Traditional Fraud Models are Fundamentally Broken and Billions in Revenue is Lost

  • Risk Management
  • 04.05.2022 01:45 pm

Organisations across the globe today use between an average of four and six different tools or platforms as part of their overall fraud and risk strategy, according to new research* from Darwinium – a next generation digital risk management platform.  Whilst this approach has become necessary to defend against the ever-evolving plethora of online threats and adversaries, it seems that the lack of a common and singular view is creating significant challenges to customer experience and authentication processes. 

Fraudsters continue to move faster than business

Online criminals are building adversarial AI tools to disrupt risk models, automating attacks to test millions of stolen or synthetic identities in seconds, and emulating devices or mimicking user behavior.  However, according to Darwinium’s Evolution Survey of fraud and risk professionals, 68% of businesses face the challenge that adversaries are adapting faster than their current fraud solutions.  

The latest data found that an enormous 81% of businesses believe that their fraud controls are impacting customer friction, yet solutions are still ‘customer blind’.  A separate independent report also presented data that showed global losses from fraud now represent 6.4% of GDP, equating to $5.38 trillion (£4.37 trillion). Alongside this, globally recognised ecommerce analysts** have recently stated that the average online transaction in 2021 had the value of approx. £100 or £76 – meaning potentially billions in lost revenue for any organisations with an online commerce function.

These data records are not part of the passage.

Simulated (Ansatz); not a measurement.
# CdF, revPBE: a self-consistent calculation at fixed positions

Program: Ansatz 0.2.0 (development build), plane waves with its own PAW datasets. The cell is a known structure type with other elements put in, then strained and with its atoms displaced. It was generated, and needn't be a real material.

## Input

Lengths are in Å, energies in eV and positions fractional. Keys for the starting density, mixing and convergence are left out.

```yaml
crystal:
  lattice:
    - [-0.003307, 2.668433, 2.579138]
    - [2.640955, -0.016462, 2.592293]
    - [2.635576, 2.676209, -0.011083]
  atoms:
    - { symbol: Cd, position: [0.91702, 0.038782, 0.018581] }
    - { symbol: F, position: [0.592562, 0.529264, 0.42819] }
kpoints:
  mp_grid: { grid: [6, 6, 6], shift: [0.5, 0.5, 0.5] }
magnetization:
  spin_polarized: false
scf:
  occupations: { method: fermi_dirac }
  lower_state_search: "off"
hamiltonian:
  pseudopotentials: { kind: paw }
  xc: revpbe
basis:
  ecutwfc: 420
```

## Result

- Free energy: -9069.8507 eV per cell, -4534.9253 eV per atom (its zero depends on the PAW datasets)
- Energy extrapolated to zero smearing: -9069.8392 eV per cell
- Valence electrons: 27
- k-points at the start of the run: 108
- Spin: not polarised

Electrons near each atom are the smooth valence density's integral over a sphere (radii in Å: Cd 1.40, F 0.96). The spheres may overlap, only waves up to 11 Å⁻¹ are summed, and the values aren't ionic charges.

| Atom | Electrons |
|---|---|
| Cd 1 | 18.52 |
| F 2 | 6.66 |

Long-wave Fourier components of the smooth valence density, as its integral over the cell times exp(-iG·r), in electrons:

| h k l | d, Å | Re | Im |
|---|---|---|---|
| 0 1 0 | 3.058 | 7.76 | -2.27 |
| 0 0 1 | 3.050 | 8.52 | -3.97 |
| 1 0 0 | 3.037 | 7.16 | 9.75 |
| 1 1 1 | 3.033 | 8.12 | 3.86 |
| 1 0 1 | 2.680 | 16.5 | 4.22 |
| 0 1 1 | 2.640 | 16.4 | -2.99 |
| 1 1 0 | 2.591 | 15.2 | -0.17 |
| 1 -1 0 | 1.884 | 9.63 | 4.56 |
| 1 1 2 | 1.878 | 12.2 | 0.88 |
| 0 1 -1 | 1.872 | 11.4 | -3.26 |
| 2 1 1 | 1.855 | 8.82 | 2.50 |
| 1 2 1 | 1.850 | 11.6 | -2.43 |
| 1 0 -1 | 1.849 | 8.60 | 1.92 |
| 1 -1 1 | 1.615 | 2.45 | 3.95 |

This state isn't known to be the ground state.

Alisdair Faulkner, co-founder and CEO at Darwinium, commented: “Digital risk protection is about continuously analysing the customer journey and behaviour, rather than a point-in-time evaluation. It requires a joined-up system that allows decision control for multiple internal stakeholders via one common view, giving them the power to adapt faster than adversaries. That could be security teams managing attacks, fraud and risk teams looking at transactional threats but also user experience teams monitoring customer experience or where cart abandonment happens.”

“We’re seeing a lot of focus in the industry on security orchestration, to integrate and connect different tools, but orchestration isn’t possible without decision control – it’s tantamount to operating dumb pipes.” 

 He continued: “Fraudsters are capitalizing on new technology to adapt attack surfaces in minutes. Outdated fraud and risk models or those businesses operating in silos not only risk being attacked, but they also risk deterring good customers, missing the opportunity to capture valuable intelligence across the customer journey due to lack of simple integration.”